Hitler, his book and followers sprang out of the fertile ground of age-old antisemitism and the then-contemporary ills that plagued Germany, including a worldwide depression and the rise of the eugenics movement there and elsewhere. To lay the wholesale slaughter of Jews, Gypsies, political prisoners and others at the feet, if you will, of Mein Kampf is drastically simplifying history.
The Bible is replete with genocidal actions--with how-to instructions more graphic than anything found in Mein Kampf. (I learned from reading this tome in middle school that if A.H. didn't kill you, he'd certainly would bore you to death) So, should the Bible be banned as well?
How about a book that details the horrors King Leopold of Belgium exacted upon millions in the Belgian Congo? Or a chronicle of the 1994 Rwandan genocide? All should be banned lest some murderous, genocidal monster cull ideas from such works? Of course not.
As with any form of free speech, objectionable ideas--voiced or printed--should be met with opposing ideas, not the elimination of either. Consequently, no book should ever be banned, much less burned.
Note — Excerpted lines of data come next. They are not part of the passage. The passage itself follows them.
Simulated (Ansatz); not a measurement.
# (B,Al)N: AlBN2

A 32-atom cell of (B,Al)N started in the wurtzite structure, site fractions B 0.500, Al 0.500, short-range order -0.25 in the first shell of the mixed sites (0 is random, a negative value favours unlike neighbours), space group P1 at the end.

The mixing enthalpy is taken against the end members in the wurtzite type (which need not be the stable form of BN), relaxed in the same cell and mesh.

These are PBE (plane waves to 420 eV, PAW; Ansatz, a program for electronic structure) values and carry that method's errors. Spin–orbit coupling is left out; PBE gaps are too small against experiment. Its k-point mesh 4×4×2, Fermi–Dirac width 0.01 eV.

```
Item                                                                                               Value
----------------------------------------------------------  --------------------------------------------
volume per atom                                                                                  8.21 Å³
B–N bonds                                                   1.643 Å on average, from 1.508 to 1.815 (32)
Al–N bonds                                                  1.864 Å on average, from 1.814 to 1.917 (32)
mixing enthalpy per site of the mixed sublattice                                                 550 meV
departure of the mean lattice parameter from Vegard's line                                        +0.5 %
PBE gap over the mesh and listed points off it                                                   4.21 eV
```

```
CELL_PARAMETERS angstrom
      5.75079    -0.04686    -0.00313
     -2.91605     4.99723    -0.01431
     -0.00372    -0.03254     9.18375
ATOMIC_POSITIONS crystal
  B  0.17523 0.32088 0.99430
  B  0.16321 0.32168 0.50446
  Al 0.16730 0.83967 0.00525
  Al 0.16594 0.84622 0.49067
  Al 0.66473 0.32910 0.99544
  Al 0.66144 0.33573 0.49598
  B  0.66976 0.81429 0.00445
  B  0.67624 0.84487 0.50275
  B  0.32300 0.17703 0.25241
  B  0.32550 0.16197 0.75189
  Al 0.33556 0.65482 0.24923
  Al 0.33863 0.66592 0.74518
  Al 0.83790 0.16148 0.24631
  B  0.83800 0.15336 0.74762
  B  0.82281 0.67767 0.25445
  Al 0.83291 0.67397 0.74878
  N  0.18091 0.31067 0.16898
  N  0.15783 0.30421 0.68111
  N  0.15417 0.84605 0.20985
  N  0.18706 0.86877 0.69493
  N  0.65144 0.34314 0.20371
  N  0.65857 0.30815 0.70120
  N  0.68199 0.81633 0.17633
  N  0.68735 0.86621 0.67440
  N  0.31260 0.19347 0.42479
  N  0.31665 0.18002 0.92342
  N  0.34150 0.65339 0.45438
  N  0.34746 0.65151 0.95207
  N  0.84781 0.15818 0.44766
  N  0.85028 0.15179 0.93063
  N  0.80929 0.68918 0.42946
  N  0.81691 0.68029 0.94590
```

Parents are free to determine what their children may or may not read. Unfortunately, there are parents who want to deprive their children of learning about classic works in school, e.g., Mark Twain’s Huckleberry Finn, The Diary of Anne Frank, et.al. However, when they press the banning of a book from a school reading list or the local library, that’s where they cross the line.
With regard to a book promoting a so-called code of conduct for pedophiles, Amazon has a right to refuse to carry such material. Amazon is not a common carrier and is well within its right to do so; the same could be said for companies offering to provide self-publishing services. Manuscripts and story ideas are turned down all the time because of the limits of time and interest.
But this is not the same as banning a book or destroying it because it harbors objectionable views.

Banned Book Week's website has numerous news stories and links regarding such action. http://www.bannedbooksweek.org
And this very site has a group dedicated to the topic: https://www.goodreads.com/group/show/...

But what are the standards. Books written by politcal prisoners? Wasn't Mandela in prison for putting land mines in a highway?
Racist rantings? Aren't we all god's chosen people? (Well maybe not the cananites.)
Your moral judgement requires us to discern the future events stemming from a work. However, we cannot know the full impact of a work until long after it's completion.

Whose book is next on your list?

It is immoral to use a people as means to an end. The taboo does not apply to inanimate objects. While I agree in principle that censorship is a violation of the categorical imperative, this violation is not always immoral. In example, I argue that child pornography is a signifigantly worse violation. In this case censorship is the socially responsible act, because exploitation is far worse than exposure.
B- i have an instinctive aesthetic discomfort with the destruction of books, but it is irrational. Keeping information from people is bad. Destroying copies of books, especially if they're still in print, doesn't really do much to keep people from accessing them.